Monday, December 23, 2024

Topaz Financial Results Ending June 2017

Posted by August 17, 2017

Topaz Energy and Marine has announced its results for the six months ended June 30, 2017.
 
Business Highlights
 
  • Boost to long term utilization with $100 million Dragon Oil (DRAGY) 5-year contract won for 6 vessels in Turkmenistan  
  • Overall core fleet utilization at 62%, while we continue to demonstrate resilience in Azerbaijan with utilization at 95%.
  • Robust EBITDA margin of 50%, despite utilization and rate pressure in Africa and MENA.
  • Resolute focus on cost control across the organization has resulted in savings of US$14m for H1 2017 compared to the same period last year.
  • Fully compliant with financial covenants: reset successfully during the period enabling Topaz to borrow to fund its growth strategy.
  • Credit Ratings by S&P and Moody’s reaffirmed and remain stable.
  • Safety continues to be Topaz’s top priority. No Lost Time Incidents (LTIs) during the past 18 months and fatalities remain at zero.
 
René Kofod-Olsen, Chief Executive Officer, Topaz Energy and Marine said, “Topaz continues to deliver value for its investors and shareholders despite the ongoing challenges of the sector.  Our focus remains on driving cost efficiencies across the business whilst continuing to make the investments that mean Topaz is able to offer a differentiated proposition to its customers.  We are beginning to see some signs of recovery in the market and we expect 2018 to offer better opportunities for growth.
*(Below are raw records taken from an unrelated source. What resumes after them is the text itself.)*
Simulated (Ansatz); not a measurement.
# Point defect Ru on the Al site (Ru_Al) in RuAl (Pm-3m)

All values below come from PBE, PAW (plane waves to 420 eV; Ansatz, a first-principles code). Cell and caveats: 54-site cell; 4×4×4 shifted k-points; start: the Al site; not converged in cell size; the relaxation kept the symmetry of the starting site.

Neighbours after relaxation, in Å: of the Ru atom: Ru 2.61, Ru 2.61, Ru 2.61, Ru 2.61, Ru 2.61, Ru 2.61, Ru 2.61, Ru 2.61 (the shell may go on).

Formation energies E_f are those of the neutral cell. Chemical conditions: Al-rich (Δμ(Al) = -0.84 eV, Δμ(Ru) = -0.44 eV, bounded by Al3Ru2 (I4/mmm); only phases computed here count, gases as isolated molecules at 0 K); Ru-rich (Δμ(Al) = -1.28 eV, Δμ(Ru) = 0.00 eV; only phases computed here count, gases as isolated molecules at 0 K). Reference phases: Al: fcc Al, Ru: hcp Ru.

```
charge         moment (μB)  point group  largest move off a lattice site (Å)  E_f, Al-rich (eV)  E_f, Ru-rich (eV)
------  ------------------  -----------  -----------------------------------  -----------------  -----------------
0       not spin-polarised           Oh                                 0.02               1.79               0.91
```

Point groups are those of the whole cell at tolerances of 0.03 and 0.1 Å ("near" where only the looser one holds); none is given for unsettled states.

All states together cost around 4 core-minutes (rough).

“We successfully completed the issuance of US$375 million 9.125% Senior Notes during the first half, which was achieved against the backdrop of both a volatile economic environment and what remains a challenging market for the offshore services sector. The positive reception from investors was testament to the robustness of our business model and long-term growth strategy. The refinancing further strengthens our long-term, sustainable capital structure, equipping Topaz for its next phase of growth.

“We also won a new $100 million contract with Dragon Oil, the upstream oil and gas subsidiary of Emirates National Oil Company (ENOC) whose principal asset is the Cheleken Contract Area, in the eastern section of the Caspian Sea, offshore Turkmenistan. Under the terms of the contract, Topaz will supply Dragon Oil Turkmenistan with six vessels, comprising five anchor-handlers and one Emergency Recovery and Response Vessel. The contract has already commenced with vessel mobilization and operation ramp-up under way. The contract is scheduled for a five-year term with a two-year option and brings Topaz’s market leading revenue backlog above $1.5 billion.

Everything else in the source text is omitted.